\makeatletter \newcommand{\justified}{% \rightskip\z@skip% \leftskip\z@skip} \makeatother

doc_type <- knitr::opts_knit$get("rmarkdown.pandoc.to")
doc_type
if(doc_type=="latex") cat("\\newpage")

Introduction

To collect data on reforms of Standing Orders, many steps had to be taken and many hands had to help. The basic idea was that two proceeding versions of the same text can be compared by putting them side by side and going through each (sub)-paragraph.

library(diffr)
old <- stringr::str_split(
"Three kind mice, see how they run!
They all ran after the farmer's wife,
Who cut off their tails with the carving knife,
Did you ever see such a thing in your life?
As three blind mice.
End", "\n")
new <- 
stringr::str_split(
"Three blind mice, see how they run!
They all ran after the farmer's wife,
they took out some cheese,
and they cut her a slice,
Did you ever see such a sight in your life 
as three kind mice?", "\n")
res <- diffr(old, new, dist="bow")
res_df <- 
  data.frame( 
    lnr1  = res$alignment_df$lnr1, 
    old = paste(substring(res$text1_orig[res$alignment_df$lnr1],1,27),"...") ,
    lnr2  = res$alignment_df$lnr2, 
    new = paste(substring(res$text2_orig[res$alignment_df$lnr2],1,27),"...") ,
    bowdist  = res$alignment_df$distance,
    type  = res$alignment_df$type, 
    stringsAsFactors = FALSE
  )
res_df[is.na(res_df)] <- ""
res_df[res_df=="NA ..."] <- ""
knitr::kable(
  data.frame(
    lnr1  = 1:6, 
    old   = unlist(old),
    lnr2  = 1:6,
    new   = unlist(new)
  ), 
  align=c("r","l","r","l")
)

Some parts might have changed, others might not have changed but were put at different locations. Those parts that have been changed might have been deleted, modified or inserted.
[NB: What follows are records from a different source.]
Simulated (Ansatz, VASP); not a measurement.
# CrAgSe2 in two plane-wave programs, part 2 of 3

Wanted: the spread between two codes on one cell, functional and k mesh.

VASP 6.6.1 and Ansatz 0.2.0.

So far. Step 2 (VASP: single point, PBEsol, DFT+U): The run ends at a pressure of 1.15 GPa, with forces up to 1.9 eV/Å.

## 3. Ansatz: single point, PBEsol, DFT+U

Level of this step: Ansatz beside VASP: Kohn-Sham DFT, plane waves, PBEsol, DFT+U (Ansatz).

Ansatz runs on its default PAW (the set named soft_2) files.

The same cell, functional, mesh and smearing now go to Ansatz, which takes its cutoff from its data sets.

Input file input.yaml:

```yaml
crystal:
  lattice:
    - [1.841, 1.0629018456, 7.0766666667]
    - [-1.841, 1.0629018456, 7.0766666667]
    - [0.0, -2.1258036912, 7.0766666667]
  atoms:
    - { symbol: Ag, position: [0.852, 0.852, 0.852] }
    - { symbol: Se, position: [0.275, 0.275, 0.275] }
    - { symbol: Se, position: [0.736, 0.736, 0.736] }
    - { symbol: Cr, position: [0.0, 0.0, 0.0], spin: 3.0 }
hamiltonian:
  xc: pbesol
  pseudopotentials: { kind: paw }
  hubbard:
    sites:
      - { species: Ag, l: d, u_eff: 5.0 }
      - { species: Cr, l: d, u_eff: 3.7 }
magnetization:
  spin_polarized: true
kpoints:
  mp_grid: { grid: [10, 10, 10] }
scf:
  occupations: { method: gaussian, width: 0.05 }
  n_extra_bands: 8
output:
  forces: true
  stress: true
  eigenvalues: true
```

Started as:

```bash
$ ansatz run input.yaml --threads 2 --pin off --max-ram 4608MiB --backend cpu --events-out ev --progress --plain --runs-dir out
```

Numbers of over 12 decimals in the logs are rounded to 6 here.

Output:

knitr::kable(res_df,align=c("r","l","r","l","r","r"))

To gather changes in that manner, the first task is to acquire all the documents that describe the status or evolution of a particular set of Standing Orders. That step incorporated finding contact persons within the parliaments and checking for completeness and consistency of the provided 'historical' documents.

While intuitively one might think about Standing Orders as explicit documents that are fully written out, most of the time this is only but a small part of the story. While so called consolidated versions exist, most of the time one needs a consolidated version and all the amendments (short, technical instructions of how to transform Standing Orders in place to a new set of Standing Orders) made to that version over time to know which set of rules was in place at a certain point in time. To apply the basic idea, all amendments had to be transformed into consolidated versions.

Documents were provided in differing form and in differing shades of quality. There might be sheets of paper, Books, Word-documents, machine readable PDFs or scans. All those various types were first transformed to Word-documents and later on freed of transformation errors and artifacts in a cleaning step.

After cleaning and consolidation, documents were restructured in such a way that each sub-paragraph corresponded to one line in a plain text file. Furthermore, lines without relevant content such as headlines or notes were marked by #§#. The restructuring made it easy for the documents to be read in by the coding programs used in the following steps.

For comparing Standing Orders effectively we made use of two types of programs: First, there are programs specialized in presenting the comparison of documents to humans. Second, there are programs that are less accessible by humans, but more standardized and therefore better suited to serve as helpers for computer programs. While we found good companions in the first category -- e.g. UltraCompare, the Notepad++ Compare Plugin, DiffDoc, WinMerge, ... see: https://en.wikipedia.org/wiki/Comparison_of_file_comparison_tools, for a list) -- we did not find any tool that suited our needs in the second category -- i.e. indicating line modifications and measuring differences.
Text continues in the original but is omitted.